French Regret End of Mandatory Military Service

(Angus Reid Global Monitor) – Most people in France think it was a mistake to abolish mandatory military service 12 years ago, according to a poll by Ifop published in Le Journal du Dimanche. 59 per cent of respondents regret the decision to suspend the practice, while 41 per cent stand by it.

(Angus Reid Global Monitor) – Most people in France think it was a mistake to abolish mandatory military service 12 years ago, according to a poll by Ifop published in Le Journal du Dimanche. 59 per cent of respondents regret the decision to suspend the practice, while 41 per cent stand by it.

In 1798, the Jourdan Act established conscription in France, by deeming every French person "a soldier (who) owes himself in defence of the nation." French conscripts have not been deployed to a war zone since the 1954-1962 Algerian war of independence.

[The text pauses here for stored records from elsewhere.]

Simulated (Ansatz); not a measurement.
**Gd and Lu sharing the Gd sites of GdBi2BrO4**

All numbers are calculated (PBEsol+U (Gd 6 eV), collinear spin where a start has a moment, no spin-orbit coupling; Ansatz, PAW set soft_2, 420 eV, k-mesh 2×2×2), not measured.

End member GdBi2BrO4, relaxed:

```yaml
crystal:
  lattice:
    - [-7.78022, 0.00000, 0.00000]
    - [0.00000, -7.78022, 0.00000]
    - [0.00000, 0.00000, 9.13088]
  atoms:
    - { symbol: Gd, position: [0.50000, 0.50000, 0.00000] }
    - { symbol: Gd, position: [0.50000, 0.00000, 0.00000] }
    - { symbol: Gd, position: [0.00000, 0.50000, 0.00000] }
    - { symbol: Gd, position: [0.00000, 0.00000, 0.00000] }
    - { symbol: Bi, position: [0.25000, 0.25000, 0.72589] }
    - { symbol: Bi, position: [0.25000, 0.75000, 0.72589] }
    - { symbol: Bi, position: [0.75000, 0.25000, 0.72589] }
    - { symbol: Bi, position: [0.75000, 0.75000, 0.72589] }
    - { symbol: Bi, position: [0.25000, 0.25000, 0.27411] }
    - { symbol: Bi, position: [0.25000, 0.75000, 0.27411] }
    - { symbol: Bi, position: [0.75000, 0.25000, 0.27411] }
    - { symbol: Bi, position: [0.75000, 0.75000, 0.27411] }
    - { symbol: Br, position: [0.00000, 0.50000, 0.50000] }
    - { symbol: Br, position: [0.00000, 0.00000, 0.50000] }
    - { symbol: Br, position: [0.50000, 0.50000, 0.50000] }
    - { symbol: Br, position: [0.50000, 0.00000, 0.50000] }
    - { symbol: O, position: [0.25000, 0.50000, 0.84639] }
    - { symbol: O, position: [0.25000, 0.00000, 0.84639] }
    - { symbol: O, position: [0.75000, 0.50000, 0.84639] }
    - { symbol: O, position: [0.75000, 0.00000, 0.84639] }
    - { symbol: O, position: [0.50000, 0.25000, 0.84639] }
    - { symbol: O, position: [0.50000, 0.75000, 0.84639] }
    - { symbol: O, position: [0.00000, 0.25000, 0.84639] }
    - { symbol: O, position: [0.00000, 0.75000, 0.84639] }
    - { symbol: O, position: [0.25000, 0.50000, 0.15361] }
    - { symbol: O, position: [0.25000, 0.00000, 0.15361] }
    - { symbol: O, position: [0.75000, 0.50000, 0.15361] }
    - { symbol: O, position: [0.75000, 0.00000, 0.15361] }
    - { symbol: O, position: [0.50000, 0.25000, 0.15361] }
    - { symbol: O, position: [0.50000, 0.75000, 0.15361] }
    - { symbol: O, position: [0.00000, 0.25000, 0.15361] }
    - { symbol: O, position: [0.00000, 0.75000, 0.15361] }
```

In 1996, the French government decided to abolish the mandatory military service. French president Jacques Chirac said the "transformation of Europe’s strategic environment in the post-Cold War era" had made a 500,000 soldier military "excessive and ponderous."

On Jun. 17, French president Nicolas Sarkozy announced a major change of course in the country’s military and security strategies. Sarkozy said France would go back to the North Atlantic Treaty Organization (NATO), and vowed to reinforce intelligence services in order to focus on "the most immediate threat—that of a terrorist attack."

According to official figures, the French army has decreased from close to 500,000 soldiers in 1989 to about 250,000 today—including reserves. Under Sarkozy’s new plan, the number is expected to fall to 225,000.

Pollling Data

Twelve years later, do you regret the suspension of the mandatory military service?

Yes

59%

No

41%

Source: Ifop / Le Journal du Dimanche
Methodology: Telephone interviews with 960 French adults, conducted on Jul. 10 and Jul. 11, 2008. No margin of error was provided.